New York, December 23, 2019 — The Saudi public prosecutor’s office announced today that a court had sentenced five people to death and three to jail terms for their roles in the October 2018 killing of Saudi journalist and Washington Post columnist Jamal Khashoggi, which took place in the Saudi consulate in Istanbul, according to news reports. The prosecutor’s office did not identify the individuals by name, and described the killing as “spontaneous,” according to the same reports.
Former Deputy Intelligence Chief Ahmed al-Asiri was acquitted due to lack of evidence, and Saud al-Qahtani, a former adviser to Crown Prince Mohammed bin Salman, was investigated but not charged in the murder, according to Saudi state-owned broadcaster Al-Arabiya.
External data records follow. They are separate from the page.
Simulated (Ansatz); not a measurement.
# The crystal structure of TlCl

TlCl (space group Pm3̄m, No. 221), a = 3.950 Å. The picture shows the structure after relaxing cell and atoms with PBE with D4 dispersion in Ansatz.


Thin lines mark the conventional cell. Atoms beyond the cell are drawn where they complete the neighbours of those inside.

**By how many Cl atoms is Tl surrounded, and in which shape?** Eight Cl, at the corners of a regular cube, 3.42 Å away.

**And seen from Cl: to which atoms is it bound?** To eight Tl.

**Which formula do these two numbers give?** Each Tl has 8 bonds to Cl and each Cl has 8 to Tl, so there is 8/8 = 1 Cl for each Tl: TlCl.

“Conducting a sham trial for the murder of journalist Jamal Khashoggi and sentencing five people to death shows that the Saudi government under Crown Prince Mohammed bin Salman is committed to an ongoing mockery of justice,” CPJ Middle East and North Africa Program Coordinator Sherif Mansour said from Washington, D.C. “The international community, including the U.S., must not allow Saudi Arabia to keep evading justice in the Khashoggi case.”
In June, Agnes Callamard, the U.N. special rapporteur for extrajudicial, summary, or arbitrary killings, issued a report finding that the disappearance of Khashoggi inside the Saudi consulate in Istanbul in October last year “constituted an extrajudicial killing for which the State of the Kingdom of Saudi Arabia is responsible.”